Premier Mike Baird is said to be considering softening his stance on outlawing greyhound racing.
Premier Mike Baird is said to be considering softening his stance on outlawing greyhound racing. LUKAS COCH

Could greyhound ban be all bark, no bite?

MIKE Baird may soften his stance on banning greyhound racing after realising he has bitten off more than he can chew.

The Premier's hard-line rhetoric has tempered in recent days amid fears a voter backlash could lose the Nationals a seat at the Orange by-election in November.

A reporter asked Mr Baird outright at a media conference on Wednesday: "So you are ruling out any possibility of a backflip."

His response, captured by Nine News, was far more cryptic than the uncompromising front he presented when introducing the ban.

"Look, I'm ruling out the possibility that I'm going to make any decisions other than what I think is the right one," Mr Baird said.

"There's no doubt that Orange will be a challenge, that's very clear."

Criticism is piling up for the Premier, with 2GB radio announcer Alan Jones dubbing him "Kim Jong Baird" as a reference to his apparent dictatorial rule over the government.

A fire and brimstone-spitting Jones went so far as to suggest the greyhound ban was driving people to suicide.

"You can only draw one conclusion - the business of the Baird Government is to drive people to take your own lives. It's beyond disgrace," he said.
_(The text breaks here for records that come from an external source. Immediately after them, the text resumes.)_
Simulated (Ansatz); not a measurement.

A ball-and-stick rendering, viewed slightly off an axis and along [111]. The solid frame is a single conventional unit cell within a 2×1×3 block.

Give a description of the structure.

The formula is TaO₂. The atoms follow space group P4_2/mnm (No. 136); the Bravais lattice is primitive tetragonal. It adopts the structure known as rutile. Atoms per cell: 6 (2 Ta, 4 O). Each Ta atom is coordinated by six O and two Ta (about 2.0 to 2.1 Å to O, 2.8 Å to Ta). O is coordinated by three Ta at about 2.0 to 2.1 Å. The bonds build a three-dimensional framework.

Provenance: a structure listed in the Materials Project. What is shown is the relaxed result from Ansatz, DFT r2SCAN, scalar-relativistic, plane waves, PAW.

A ReachTEL poll of Orange voters published in the Daily Telegraph this week had the Nationals' primary vote down to 34.6%, a far cry from the 66% when outgoing Andrew Gee was a candidate at the 2015 election.

Mr Gee has since moved to the federal sphere.

The poll also revealed 39.6% of Orange voters preferred Mr Baird as Premier, just a fraction more than the 39% who were now behind Transport Minister Andrew Constance.

Deputy Premier Troy Grant's leadership of the Nationals also hangs in limbo over the Orange by-election results.

The NSW Greyhound Racing Industry Alliance now has two legal challenges to the ban - one in the Supreme Court and the other in the High Court.

The Supreme Court challenge argues the report that led to the ban was flawed and the legislation is invalid as result.

The High Court matter questions the law itself, with the industry claiming it offends Section 92 of the Constitution by restricting free trade between states.